National Grid is working with generators and distributors to develop cost-effective approaches to manage these new issues in a variety of industry forums and working groups.

Decarbonisation of heat and transport

As part of the Government’s mitigation of climate change risks, the legally binding targets for the decarbonisation of heat and transport assume the progressive move from fossil fuels to electricity generated from carbon free technologies. For heating, this means a move away from gas towards electricity – primarily heat pumps as these are a very efficient way of providing space heating. For transport, it is the growth of hybrid and battery vehicles. The Government’s projections are that this move to electricity for heating and transport will increase the demand on the nation’s electricity system by around 40-60% by 2050.

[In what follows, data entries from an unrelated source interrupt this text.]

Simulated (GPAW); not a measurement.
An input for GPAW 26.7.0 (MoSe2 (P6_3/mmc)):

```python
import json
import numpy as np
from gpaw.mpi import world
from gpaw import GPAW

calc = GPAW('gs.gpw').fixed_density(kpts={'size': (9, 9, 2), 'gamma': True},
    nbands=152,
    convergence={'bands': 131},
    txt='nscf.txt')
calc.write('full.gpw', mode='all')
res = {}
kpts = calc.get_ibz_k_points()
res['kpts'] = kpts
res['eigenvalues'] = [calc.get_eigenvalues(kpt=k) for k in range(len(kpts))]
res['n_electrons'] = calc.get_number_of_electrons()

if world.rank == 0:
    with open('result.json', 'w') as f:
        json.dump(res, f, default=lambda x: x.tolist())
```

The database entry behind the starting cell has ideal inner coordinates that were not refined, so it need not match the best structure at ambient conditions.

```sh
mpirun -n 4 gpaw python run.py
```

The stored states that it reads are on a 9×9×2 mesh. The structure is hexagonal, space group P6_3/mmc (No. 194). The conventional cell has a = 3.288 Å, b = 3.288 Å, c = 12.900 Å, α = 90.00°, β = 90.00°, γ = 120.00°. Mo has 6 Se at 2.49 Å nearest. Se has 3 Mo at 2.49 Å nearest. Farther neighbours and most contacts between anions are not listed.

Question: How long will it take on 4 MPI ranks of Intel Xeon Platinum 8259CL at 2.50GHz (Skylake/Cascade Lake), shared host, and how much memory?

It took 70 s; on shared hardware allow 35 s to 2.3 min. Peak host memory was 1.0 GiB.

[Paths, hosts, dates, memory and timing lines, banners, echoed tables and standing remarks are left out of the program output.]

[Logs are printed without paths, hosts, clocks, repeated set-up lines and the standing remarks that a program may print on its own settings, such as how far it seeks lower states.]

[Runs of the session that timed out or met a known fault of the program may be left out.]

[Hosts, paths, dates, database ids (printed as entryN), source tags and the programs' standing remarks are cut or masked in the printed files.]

Nuclear is a low carbon generation technology, but clearly has its own engineering challenges. In terms of transmission and distribution system management, nuclear generation has been a challenge because the original (1950s) reactor designs were difficult and slow to flex up or down in response to changing requirements. As the mix of generation on the system tends more towards intermittent renewables, the historic inflexible nature of nuclear generation poses new challenges for National Grid in being able to balance the system.

A new fleet of nuclear generation is likely to come on stream from the early 2020s. Modern reactor design and technology mean that much greater flexibility should be available, although as with all things nuclear, flexible operating regimes will have to be explicitly addressed in the safety cases associated with each new reactor.


Although used for transmission at very high voltages over hundreds of kilometres, DC has not been used as a distribution technology for a century (even though some instances lingered around until the 1970s). However the emergence of renewable generation, the electronic converters it uses and the benefits of using storage with this sort of generation technology, has created a resurgence of interest in DC as a local distribution method. Currently there are exploratory trials being undertaken, although a significant return to DC stills seems remote.


Europe poses two future challenges to the arrangements in Great Britain, and both are linked. The first is the increase in interconnection capacity between Great Britain and other countries, and the second is the implementation of pan-European grid codes. 

Currently (as of late 2014) there are four interconnectors from Great Britain:

  • 2GW to France
  • 1GW to Netherlands
  • 500MW to Northern Ireland
  • 500MW to the Republic of Ireland

A fifth interconnector to Belgium is under consideration.

To harmonize a more interconnected Europe, the EU is rolling out a dozen grid code documents over the period 2014-17. These will be EU law and have direct effect in all EU countries. They will have significant effect on the electricity market and on the requirements placed on all who generate electricity (even down to domestic level) as well as new requirements on some users of electricity.